“Robert Dick, l’altra dimensione del flauto. Intervista a tutto campo all’autore di The Other Flute” - versione inglese (stralci)
di Renata Cataldi
To begin some questions about your formative experiences:
tell us something about your first social and domestic milieu
I grew up in a middle class housing project in Manhattan, called Stuyvesant Town. My mother was a piano teacher and my father sold industrial plastics. Growing up in the heart of New York City was a very strong influence: the decisiveness, the fast pace, the quest for excellence.
the musical stimuli you received in your infancy and childhood
Because of my mother, there was classical music in our home -- and classical music only. Neither of my parents listened to any other kind of music, and listening for them meant going to concerts, which we did often. They listened to very few recordings at home. At Carnegie Hall, Town Hall, the Brooklyn Academy of Music and other great concert halls, we heard pianists, violinists, chamber music, orchestras. And also, memorably, Rampal when age 10! (I was 10, not he.). I don't remember any particular musical stimuli in infancy. During my childhood, my mother started teaching the piano, so I heard lots of counting aloud. I'm afraid that it made me not want to learn the piano.
why and when did you decide to study music and the flute?
Besides classical music, the only time any other music got into our home was when we kids were sick and had to stay home from school. Given an AM radio to keep us entertained, we listened to early Rock 'in roll, Top 40 Radio. That's how I heard "Reckon Robin" in 1957 when I was seven. This tune had a piccolo solo instead of a saxophone solo and I was captivated. I began a campaign to get a flute and my mother called several teachers, all of whom said that I was too young and to try after I became eight. So one day after school in 1958, I was surprised with a flute teacher and a flute. I was in love with it from the first note. That sounds romanticized, perhaps, but its true.
about your teachers
My first teacher was Nat Hovel, a jazzer who played saxophones and some flute. A bit more than a year later, I was ready for a true flute teacher and studied with Henry Zloty for eight years. He was my main teacher. Zloty had played piccolo in the NBC Symphony with Toscanini and the Souse Band with John Philip Souse! I studied with James Papooses of the Boston Symphony at Tangle wood for two summers and also took a course with Tarried Anthony Dyer while at Tangle wood. At seventeen, I realized that I had to go to Julius Baker. The one year I studied intensively with him as a private student revolutionized my playing. There was a period of about three years, from age 19 - 22, when I took no flute lessons. I needed to be on my own. Then, while a composition student at the Yale School of Music, I decided to take some lessons with Thomas Nye's. We had a strange, uncomfortable relationship because he was very conservative and I was not, having already written my first book "The Other Flute: A Performance Manual of Contemporary Techniques". Even so, I learned an enormous amount from Nyfenger; he was a wonderful catalyst to get students to stop thinking and living like students and prepare for the professional world.

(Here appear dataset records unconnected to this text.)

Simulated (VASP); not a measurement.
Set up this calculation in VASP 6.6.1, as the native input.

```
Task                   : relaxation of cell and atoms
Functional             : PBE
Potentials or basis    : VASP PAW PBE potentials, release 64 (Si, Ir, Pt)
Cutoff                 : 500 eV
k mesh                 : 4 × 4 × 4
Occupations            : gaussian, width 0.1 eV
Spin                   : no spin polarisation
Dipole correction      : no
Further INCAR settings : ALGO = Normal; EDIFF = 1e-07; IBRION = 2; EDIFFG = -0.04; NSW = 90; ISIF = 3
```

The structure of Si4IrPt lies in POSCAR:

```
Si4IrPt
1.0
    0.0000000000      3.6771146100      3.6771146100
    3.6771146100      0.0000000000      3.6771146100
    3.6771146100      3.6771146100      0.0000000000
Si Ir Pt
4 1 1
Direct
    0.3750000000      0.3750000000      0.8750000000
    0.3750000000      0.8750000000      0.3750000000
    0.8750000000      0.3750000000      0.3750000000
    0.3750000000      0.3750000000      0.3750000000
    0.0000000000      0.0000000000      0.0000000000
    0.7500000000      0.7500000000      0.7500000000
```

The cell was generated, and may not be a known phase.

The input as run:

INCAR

You describe yourself as „a musician with XXI century skills and XVIII century attitudes". Could you tell us about that?
In the 19th century there was a schism in the world of European music. Creativity and performance were separated from each other. In the 18th century, musicians were trained as MUSICIANS first and as players of several instruments secondly. Thus all players had creative skills and could compose and improvise. I am one of the many musicians worldwide who see the role of the musician in its 18th century terms. Its just that we are playing the music of our time -- composing, performing and improvising.
Your way to conceive instrument as always in progress, led you to make modified flutes, led you to imagine particular kinds of flute and led you to invent prototypes. Could you tell us about that?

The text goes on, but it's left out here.